On Rehearing.
In the original opinion we said: “We have not considered the possibility of the plaintiff’s recovery on the basis of a quantum meruit. No such alternative cause of action is presented by the pleadings,” etc. This was not strictly accurate, if the alternative plea to the effect that if a 5 per cent, commission was not agreed to be paid, then a reasonable commission was to be paid which was alleged to be 5 per cent., may properly be called a quantum meruit. However, no question arose on that plea. What we meant by the language quoted was that plaintiff alleged an express contract of employment to procure a purchaser for the ranch, not a part of the ranch, or an undivided interest therein. There was no basis in the pleadings for recovery of a reasonable commission for procuring the sale of a part interest in the ranch, upon failure to prove that he procured a purchaser of the entire ranch. Had plaintiff proved his allegations of an employment (duly authorized) to procure a purchaser for the ranch, but had failed to prove an express agreement to pay a commission of 5 per cent., he could upon proof of a reasonable commission for his services have recovered same under his alternative plea. But whether he proved an express agreement to pay a commission of 5 per cent., or a reasonable commission, he could not recover anything under his pleadings if he failed to prove that he had procured a purchaser for the ranch. In other words, he alleged no alternative cause of action enabling him to recover as upon a quantum meruit, for procuring a purchaser of a half interest in the ranch.
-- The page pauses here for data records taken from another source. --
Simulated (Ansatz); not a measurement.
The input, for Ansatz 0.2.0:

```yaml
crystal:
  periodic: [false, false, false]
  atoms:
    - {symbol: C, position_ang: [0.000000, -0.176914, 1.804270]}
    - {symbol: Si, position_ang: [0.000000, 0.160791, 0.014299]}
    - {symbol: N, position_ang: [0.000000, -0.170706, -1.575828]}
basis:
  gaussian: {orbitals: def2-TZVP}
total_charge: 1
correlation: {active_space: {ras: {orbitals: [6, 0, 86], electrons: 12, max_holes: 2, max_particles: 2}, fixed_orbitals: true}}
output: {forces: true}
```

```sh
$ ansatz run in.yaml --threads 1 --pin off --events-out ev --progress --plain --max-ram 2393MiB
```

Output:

The rule we have in mind was applied in Evangelical Lutheran Bethel Church v. Love (Tex.Civ.App.) 243 S.W. 616, where it was held that one pleading a specific contract only cannot recover on a quantum meruit, that is, for a partial performance of the duties assumed by him under the contract.
Upon the question of remanding the case instead of rendering judgment for appellant, we have nad occasion since the *243writing of the opinion to make a thorough study of that question in another case, and to express our views in an opinion on motion for rehearing regarding applicable statutes and legal principles. Williams v. Safety Casualty Co. (Tex.Civ. App.) 97 S.W.(2d) 729. In that case we expressed the conclusion that the test by which to determine the duty of a Court of Civil Appeals to remand a case rather than to render judgment is whether “it is necessary that some matter of fact be ascertained or the damage* to be assessed or the matter to be decreed is uncertain.” R.S.1925, art. 1856. By that test, applied to the record in the instant case, we have no discretion, we think, to remand for a new trial.
The motion for rehearing is overruled.